Hey, hey, naturalistas! I was originally going to post about my son’s locs progress but something else came up. I was hanging out on my porch this evening catching a cool breeze with my son and some neighbourhood children when I noticed one of the girls had a bald spot. She is my neighbour, sometimes I walk their dog and I have noticed her neglected hair since a year ago, when I first met her. Her hair hasn’t grown since, and was looking worse!
I obtained permission from her dad to moisturize her hair on my porch. Living in a rural, small town with no Black hairstores, much less one catering to our natural hair and having a clueless White mother who was quite befuddled with her head, I don’t blame them. Her mom was using shampoo formulated for European hair, and Vaseline. Just, NO!
K, we will call her has more of her African father’s coily texture but beautiful golden blonde hair and a mix of loose curls at her crown and stunning yellow-green eyes. It made me aggravated to see her playing with girls who had their long hair in ponytails while her own beautiful hair was drier and sparser than a desert.
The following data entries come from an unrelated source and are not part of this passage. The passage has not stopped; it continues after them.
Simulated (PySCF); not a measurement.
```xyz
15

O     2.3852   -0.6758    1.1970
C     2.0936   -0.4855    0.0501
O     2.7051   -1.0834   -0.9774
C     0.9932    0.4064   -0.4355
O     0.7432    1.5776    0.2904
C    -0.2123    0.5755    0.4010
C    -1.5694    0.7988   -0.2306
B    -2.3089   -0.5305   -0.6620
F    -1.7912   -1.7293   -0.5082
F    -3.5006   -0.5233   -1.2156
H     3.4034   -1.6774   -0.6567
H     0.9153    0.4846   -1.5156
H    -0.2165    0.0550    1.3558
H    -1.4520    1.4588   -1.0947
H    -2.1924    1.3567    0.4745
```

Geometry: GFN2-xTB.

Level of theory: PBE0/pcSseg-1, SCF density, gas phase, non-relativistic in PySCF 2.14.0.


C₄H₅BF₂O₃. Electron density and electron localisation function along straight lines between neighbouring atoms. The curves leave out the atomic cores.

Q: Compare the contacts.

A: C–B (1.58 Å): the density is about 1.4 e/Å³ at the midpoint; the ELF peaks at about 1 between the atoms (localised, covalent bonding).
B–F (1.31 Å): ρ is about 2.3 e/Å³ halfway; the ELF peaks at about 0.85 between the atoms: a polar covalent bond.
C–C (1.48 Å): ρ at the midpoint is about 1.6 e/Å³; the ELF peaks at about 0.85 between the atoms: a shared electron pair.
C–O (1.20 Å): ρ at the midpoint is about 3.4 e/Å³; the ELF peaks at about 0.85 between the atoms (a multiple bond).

I started with a spritz of water and castor oil made from my island, Dominica, to help grow the bald spot and sparse hairs thicker and healthier. I then added a hair butter to the entire head and combed through, detangling with a wide tooth comb. Immediately, the texture went from dry and rough to soft and moisturized. It wasn’t long enough to go in a ponytail (TWA) so I tucked her ends in with bobby pins and sent her home with a tub of Shea butter, Cantu conditioner and the hair butter.
Her mother may not know how to properly wash and moisturize her hair. I just want to set her off on the right road, giving her the basic information and products so she can try them out and see that they work better than Vaseline. All I want to see is that beautiful, little girl with a thick head of curls. After all, nobody is born knowing how to care for natural hair. It is a process, a learning process, one that every person with any type of African hair deserves to embark on.
*I’ll follow up on K’s hair this week, y’all!